Film festival presents Ward-Brown’s ‘Never Been a Time’

A still from Denise Ward-Brown’s film “Never Been a Time.”

“Never Been a Time,” a documentary film by Denise Ward-Brown, associate professor in the Sam Fox School of Design & Visual Arts at Washington University in St. Louis, will be screened Sunday, Nov. 5, as part of the 26th annual St. Louis International Film Festival.

The film traces a line from the 1917 East St. Louis, Ill., race riot through the civil rights movement to the 2014 protests in Ferguson, Mo., over the shooting death of Michael Brown, and the 2017 protests in Minnesota over the shooting death of Philando Castile.

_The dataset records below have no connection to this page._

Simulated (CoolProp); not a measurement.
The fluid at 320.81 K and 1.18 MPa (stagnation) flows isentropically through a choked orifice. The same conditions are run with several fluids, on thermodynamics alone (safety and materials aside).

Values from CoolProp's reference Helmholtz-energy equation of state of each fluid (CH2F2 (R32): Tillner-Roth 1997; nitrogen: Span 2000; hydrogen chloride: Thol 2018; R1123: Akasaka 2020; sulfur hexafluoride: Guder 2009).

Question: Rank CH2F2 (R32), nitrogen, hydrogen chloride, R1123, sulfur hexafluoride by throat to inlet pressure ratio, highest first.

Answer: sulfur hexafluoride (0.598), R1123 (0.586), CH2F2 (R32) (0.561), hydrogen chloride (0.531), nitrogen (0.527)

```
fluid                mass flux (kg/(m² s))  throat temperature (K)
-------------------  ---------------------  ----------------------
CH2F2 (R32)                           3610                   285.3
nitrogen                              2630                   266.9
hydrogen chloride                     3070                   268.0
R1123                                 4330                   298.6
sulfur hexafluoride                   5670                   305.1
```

“Never Been a Time” will be featured as part of “Mean Streets: Viewing the Divided City Through the Lens of Film and Television.” The five-day program explores how film and television reflect — both consciously and unconsciously — problems within U.S. society, including the overt and covert racism that has long segregated our cities. The program is presented by Washington University Libraries, the Sam Fox School’s College of Architecture and Graduate School of Architecture & Urban Design, Cinema St. Louis, the Center for the Humanities in Arts & Sciences and the Missouri History Museum, in conjunction with “The Divided City” initiative.